The petition about the worsening of cycling on the London Road has now passed 1200 and will be debated at Council on Tuesday 18th February. However cycling representatives took the opportunity to present to Cabinet on Wednesday 12th February. I also made a presentation to Cabinet in more general terms about cycling issues on our roads. You can read this presentation below:
This administration has done much to promote off road cycling – support for Two Tunnels, the Odd Down circuit, Batheaston bridge, but if for instance the soon to be implemented “on street” hire bikes are to be successful our streets must be made more cycle friendly.
It is in “on street” facilities that investment is needed. It is not enough to point to money invested in off road routes and ignore the dangers to people riding bikes on our roads every day.
The London Road issue is just one of the areas where the safety of people riding bikes is very poor. I will not repeat what has already been said, but I hope the cabinet will look closely at the options put forward by officers and choose the one that is best for safety of cyclists. My own preference is not on the list, but would be for a bus lane all the way in from the Batheaston roundabout to the Cleveland Bridge.
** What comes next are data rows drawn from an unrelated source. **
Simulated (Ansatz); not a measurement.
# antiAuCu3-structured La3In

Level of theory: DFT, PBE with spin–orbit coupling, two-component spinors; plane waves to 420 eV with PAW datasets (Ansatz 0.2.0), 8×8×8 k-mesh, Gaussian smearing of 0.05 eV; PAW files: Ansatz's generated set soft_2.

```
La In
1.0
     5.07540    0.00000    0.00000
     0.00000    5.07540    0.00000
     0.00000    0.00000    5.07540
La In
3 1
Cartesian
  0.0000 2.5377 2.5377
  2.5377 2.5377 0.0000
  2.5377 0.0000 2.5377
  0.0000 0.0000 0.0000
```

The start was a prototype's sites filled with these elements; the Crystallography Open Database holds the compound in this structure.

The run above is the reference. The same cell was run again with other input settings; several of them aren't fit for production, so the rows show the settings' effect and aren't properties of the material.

The potential increase in journeys by bike in Bath is through general riding into and out of the city every day and that is mostly on our roads. I note too that Sustrans are looking at routes and links across the council area. Many of the improvements that Sustrans will recommend will be on road.
If we are to make streets safer for people on bikes it is inevitable that space will have to be taken from motor vehicles. The Cabinet must not shy away from this. For the long term benefits of reduction in pollution and congestion, better health and addressing climate change, they must be brave enough to reallocate road space. It is no longer acceptable to put “traffic flow” as the top priority.
In the 2014/15 budget we propose to spend nearly £10m on roads and in addition this year an extra £2m, so road repair and maintenance could be said to indirectly affect cycling, yet none of this goes into cycling infrastructure such as advance stop lines, protected (or even unprotected) cycle lanes and there is no reallocation of road space to cyclists. People on bikes are expected to mix it with motor vehicles or get off their bikes.
I will leave you with a quote from an architect who has worked on cycling strategies in Continental Europe, London and New York.
Jan Gehl, writing in cycling weekly said:
“In the UK the focus on smoothing traffic flows has left everyone else at the margins.”
It is time that people riding bikes were brought in from the margins.